Can Carriers Adopt Agile Practices?

Posted on June 16, 2014

Recently I attended the Telecommunications Industry Association Network of the Future Conference in Dallas. The conference was well attended and featured a combination of informative keynotes and a series of lively panel discussions. I participated as a panelist for the 5G Networks track Carrier Aggregation Across Licensed and Unlicensed Spectrum. (I wrote about this in my last blog.)

Over the next few months I plan to blog about some of the conference’s themes But for this post, I want to focus on the conference’s front-and-center issue: the adoption and growth of Software Defined Networks (SDN) and Network Function Virtualization (NFV).

SDN allows network topologies to be defined via software. Think of it as using “digital wires” to interconnect the network. SDN enables the decoupling of the system that makes decisions about where traffic is sent, called the “control plane”, from the underlying systems that forward traffic to the destination, called the “data plane.” The key benefit here is that ease in changing network topology. The first network area to really benefit from SDN is called the vGI-LAN. That’s the IP network between the packet gateway and the public Internet. It’s also the natural starting place for this type of network evolution.
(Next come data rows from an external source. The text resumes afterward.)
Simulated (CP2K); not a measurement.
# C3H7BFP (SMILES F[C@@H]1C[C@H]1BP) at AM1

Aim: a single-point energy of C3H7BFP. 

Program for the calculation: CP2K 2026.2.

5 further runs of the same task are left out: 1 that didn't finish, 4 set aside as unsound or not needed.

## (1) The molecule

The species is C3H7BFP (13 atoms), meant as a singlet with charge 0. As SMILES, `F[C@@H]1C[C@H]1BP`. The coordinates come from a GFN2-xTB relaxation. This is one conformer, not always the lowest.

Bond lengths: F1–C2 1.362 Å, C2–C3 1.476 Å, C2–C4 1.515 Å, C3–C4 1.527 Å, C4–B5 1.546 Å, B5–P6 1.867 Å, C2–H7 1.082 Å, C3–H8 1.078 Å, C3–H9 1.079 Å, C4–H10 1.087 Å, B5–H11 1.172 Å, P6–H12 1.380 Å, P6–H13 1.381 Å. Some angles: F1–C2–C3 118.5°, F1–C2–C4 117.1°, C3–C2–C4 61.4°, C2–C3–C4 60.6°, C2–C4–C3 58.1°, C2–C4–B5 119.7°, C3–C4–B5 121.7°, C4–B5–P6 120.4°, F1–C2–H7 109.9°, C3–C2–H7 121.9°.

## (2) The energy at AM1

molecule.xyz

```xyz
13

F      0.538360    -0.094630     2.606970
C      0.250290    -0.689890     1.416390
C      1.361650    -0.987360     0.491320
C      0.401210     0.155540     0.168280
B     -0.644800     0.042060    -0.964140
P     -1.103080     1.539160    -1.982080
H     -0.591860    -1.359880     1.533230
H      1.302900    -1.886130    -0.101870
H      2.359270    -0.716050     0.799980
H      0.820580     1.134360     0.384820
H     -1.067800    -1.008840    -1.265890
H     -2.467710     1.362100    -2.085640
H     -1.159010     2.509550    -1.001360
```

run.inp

NFV is related to SDN and allows network functions such as the evolved packet core Mobility Management Entity (MME) or Packet Data Network Gateway (PGW) to be virtualized and “freed” from the underlying dedicated hardware, and to run on commodity systems. This is of course the overwhelming trend in enterprise and Internet computing; and it’s been fundamental to the amazing growth of offerings such as Amazon Web Services.

So what does this mean for operators who adopt the trend? With SDN or NFV virtualization, operators can:

  • Quickly implement improvements, changes, and even rollout new services in totally new ways
  • Rapidly align the network with current business priorities—and without lengthy multi-year projects
  • Experiment with new services and changes on a sub-section of their subscriber base, in the same manner that web companies such as Amazon.com and Facebook do.
  • Transition—likely slowly at first—from “waterfall” development, which is characterized by much longer lead times than Agile development.

Operators can also adopt the “DevOps” model used by many Internet companies, which closely aligns the roles of software development with production IT.

Traditionally IT teams have managed Operation System Support (OSS) and Business Support Systems (BSS) functions, and network teams have managed the core network. With virtualization, these lines are blurring. Because the increasing majority of network functions will be virtualized in commodity hardware housed in data centers, the bulk of network management might actually be controlled by IT. That’s a big change!

For vendors, this can only be positive news. Sales cycles will likely be shorter, and new opportunities for software companies to provide technology to the operators will proliferate. So it’s important that vendors in this space adapt, as well, and speak this Agile language.

SDN- and NFV-based deployments promise powerful capability for quick network evolution. Devicescape’s Wi-Fi Service Platform is built from the ground up using virtualization and can easily integrate into the NFV model. It’ll be interesting to see where the adoption of Agile processes take the network.